Mystic Pig has an involving plot, but far more important than this, and where the book finds its strength, is in the warm, firm, lucid characterisation of its protagonists, as well as its brilliant capture of the carnival that is New Orleans, a character every bit as well-formed as the rest.

I haven't read Katrovas' poetry but the prose style has a jaggedly defined quality, a clipped lyricism, a stripped lucidity, which perfectly serves its subject matter - the dark heart of middle-aged manhood, the writhing beneath the stoic surface. This is an intensely masculine work, but one which manages to avoid the clichés and fatuities of other paeans to "manliness", capturing an unfakeable emotional honesty.

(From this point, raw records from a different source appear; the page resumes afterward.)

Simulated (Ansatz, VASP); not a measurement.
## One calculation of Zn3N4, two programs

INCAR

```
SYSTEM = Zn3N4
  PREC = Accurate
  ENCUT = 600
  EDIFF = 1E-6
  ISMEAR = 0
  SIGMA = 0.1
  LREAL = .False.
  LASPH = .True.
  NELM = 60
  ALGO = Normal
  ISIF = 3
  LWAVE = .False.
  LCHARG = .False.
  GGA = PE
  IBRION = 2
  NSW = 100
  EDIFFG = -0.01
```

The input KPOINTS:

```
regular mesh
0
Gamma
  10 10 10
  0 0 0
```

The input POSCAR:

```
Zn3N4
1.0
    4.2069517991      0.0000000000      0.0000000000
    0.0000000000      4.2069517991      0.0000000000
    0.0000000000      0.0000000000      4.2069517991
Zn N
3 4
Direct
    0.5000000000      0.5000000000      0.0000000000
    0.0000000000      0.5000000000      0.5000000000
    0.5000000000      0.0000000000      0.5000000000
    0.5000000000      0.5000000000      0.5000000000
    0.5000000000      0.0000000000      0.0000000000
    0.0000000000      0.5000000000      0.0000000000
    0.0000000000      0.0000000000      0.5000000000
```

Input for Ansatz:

The novel is not flawless. A lengthy sub-plot concerning a schizophrenic employee of Nathan's who ventriloquizes with his penis (yes, you read that right) is nearly but not quite entertaining enough to justify the length spent on it. And while there is a highly effective narrative twist nearing the end which is truly effective and affecting, another at the very end somehow feels un-needed. There's a also little bit too much about the process of cooking for my liking. .....Yet these are trifling asides to a very finely realised work of characterisation, of Nathan, of Willie, and of New Orleans itself. "Hell is the place between words and the world" writes Bart in his eponymous poem. Mystic Pig navigates the limbos and purgatories of life to create something involving, invigorating and moving.

Any cop? Honest, lyrical, funny. Yes.